Fashion, they say, is like eating; you shouldn’t stick to the same menu, but that is where this educated elite from the Gold Coast era in Ghana’s history, broke the cycle.
Even more, Kobena Sekyi, who was a nationalist lawyer, dared to be different, sticking only with his traditional African cloth for all of his life, even attending court proceedings in his choice for fashion.
The celebrated Pan-Africanist was also a politician and a writer, and the last president of the Aborigines Right Protection Society (ARPS) in the Gold Coast (now Ghana).
He was, and perhaps remains, the only educated elite in Africa who vowed never to wear European clothing again, and became the first lawyer in the British colony to appear in court in a traditional African cloth.
According to details on @GhanaianMuseum on Twitter, Kobena Sekyi never wore European dress again until he died in 1956.
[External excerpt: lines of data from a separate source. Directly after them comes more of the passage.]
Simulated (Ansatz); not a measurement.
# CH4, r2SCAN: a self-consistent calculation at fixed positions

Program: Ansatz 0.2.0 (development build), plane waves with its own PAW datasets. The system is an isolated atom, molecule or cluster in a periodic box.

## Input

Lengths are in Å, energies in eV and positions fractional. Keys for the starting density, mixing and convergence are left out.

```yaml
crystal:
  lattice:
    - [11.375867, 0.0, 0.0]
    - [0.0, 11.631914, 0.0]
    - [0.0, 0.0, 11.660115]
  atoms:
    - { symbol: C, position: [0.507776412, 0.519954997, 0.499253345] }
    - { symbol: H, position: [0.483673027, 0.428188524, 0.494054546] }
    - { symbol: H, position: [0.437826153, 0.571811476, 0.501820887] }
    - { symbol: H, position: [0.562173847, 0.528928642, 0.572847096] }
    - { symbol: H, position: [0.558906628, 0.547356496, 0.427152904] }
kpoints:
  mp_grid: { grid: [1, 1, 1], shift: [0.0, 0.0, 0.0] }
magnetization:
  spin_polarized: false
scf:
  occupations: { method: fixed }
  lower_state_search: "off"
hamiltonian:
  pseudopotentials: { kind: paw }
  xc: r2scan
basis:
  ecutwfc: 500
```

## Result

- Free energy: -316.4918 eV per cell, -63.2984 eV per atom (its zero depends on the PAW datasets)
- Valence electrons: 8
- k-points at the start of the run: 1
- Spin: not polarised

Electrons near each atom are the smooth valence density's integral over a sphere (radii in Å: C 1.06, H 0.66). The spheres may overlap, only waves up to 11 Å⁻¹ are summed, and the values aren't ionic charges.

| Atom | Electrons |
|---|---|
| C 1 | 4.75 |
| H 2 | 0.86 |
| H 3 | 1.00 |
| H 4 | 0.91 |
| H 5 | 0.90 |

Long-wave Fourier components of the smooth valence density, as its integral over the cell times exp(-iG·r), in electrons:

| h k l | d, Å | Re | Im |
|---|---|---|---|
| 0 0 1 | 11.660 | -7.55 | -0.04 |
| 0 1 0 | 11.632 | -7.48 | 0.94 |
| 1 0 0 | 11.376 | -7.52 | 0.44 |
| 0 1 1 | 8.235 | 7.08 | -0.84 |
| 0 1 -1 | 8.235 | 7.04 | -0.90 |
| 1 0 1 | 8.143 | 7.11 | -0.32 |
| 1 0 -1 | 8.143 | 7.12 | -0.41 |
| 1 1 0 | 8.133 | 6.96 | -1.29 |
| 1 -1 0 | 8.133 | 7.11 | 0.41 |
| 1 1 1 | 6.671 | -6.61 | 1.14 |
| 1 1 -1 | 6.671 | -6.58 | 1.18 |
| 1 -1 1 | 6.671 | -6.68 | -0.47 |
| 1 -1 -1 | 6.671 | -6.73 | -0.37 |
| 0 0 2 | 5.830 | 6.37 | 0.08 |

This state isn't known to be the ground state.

Born on November 1, 1892, as William Esuman-Gwira Sekyi, he was better known as Kobena Sekyi. He was a firebrand nationalist who became the president of the Aborigines’ Rights Protection Society (ARPS), an aboriginal organization that fought and won their battle against the British obnoxious Land Bill of 1897 that seek to give Queen Elizabeth of England all the unoccupied lands in Gold Coast (Ghana) and also entire British West Africa in general.
Kobena Sekyi was also executive member of the National Congress of British West Africa (NCBWA), and member of the Coussey Committee for constitutional change that finally pave way for the independence of Ghana.
As a person born into the Gold Coast coastal aristocratic Fante family and a highly educated member of his society, he was brought up to believe that European culture was superior to African culture. But it did not take long for Sekyi to commit class suicide and transmogrify into an unshakable apostle of African values, traditions and culture. Sekyi did not only became an unrepentant hardcore Pan-Africanist in his days, but, in fact, he lived and practiced African culture and traditions to the very core; so much that ‘he vowed never to wear European clothing again, and became the first lawyer in the colony to appear in court in a traditional African cloth. He never wear coat and European dress until he died in 1956.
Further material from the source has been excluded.